Black Ship Japan- South Country Vision (Track Review)




Written by Pat Moran

Black Ship Japan takes its name from the fateful 1853 encounter between U.S. naval commodore Matthew Perry and Japan’s isolationist Tokugawa shogunate. Perry’s black ships triggered the collapse of traditional feudal Japan, which was followed by the country’s accelerated modernization.

The black ships have inspired songs by Japanaese pysch rockers Sadistic Mika Band and Japanese-American alt violin virtuoso Kishi Bashi (K Ishibashi). Black Ship Japan tackle this cultural tipping point, not with Sadistic Mika Band’s face-melting hard rock or Ishibashi’s sprightly tribute to Django Reinhardt & Stephane Grappelli’s Le Quintette Du Hot Club De France.

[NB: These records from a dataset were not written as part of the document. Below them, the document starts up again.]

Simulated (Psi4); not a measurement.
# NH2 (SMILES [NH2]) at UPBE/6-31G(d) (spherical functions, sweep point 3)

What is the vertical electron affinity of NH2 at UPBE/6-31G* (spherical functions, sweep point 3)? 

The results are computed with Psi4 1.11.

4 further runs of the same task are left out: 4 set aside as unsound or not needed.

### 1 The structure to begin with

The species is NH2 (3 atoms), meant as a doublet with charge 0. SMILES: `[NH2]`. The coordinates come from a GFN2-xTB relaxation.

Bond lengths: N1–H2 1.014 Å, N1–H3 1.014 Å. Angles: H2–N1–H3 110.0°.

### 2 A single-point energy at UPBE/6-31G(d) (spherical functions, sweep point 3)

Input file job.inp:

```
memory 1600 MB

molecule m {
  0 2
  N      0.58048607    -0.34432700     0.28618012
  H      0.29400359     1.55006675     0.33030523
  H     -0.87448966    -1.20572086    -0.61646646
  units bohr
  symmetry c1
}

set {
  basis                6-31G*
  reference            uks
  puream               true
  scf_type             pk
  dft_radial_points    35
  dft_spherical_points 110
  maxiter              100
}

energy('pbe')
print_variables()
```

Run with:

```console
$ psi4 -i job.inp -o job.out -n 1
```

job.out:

Instead, on “South Country Vision,” the mysteriously-monikered jazz combo turns to the meticulously composed blues-based jazz of Duke Ellington for inspiration. With hissing brushes on the drums, bent blue note guitar, descending meditative piano patterns and arching honeyed horns, Black Ship Japan depicts one of the world’s most transformative encounters with a classicist yet experimental jazz fusion masterwork.   

The result is forlorn yet soothing, intimate yet majestic. “South Country Vision” takes its time as it unfurls like waves gently lapping against the bows of the band’s titular vessels, creating space for a trilling piano fill plus a spotlight for a pointillist and percussive Django-style guitar solo.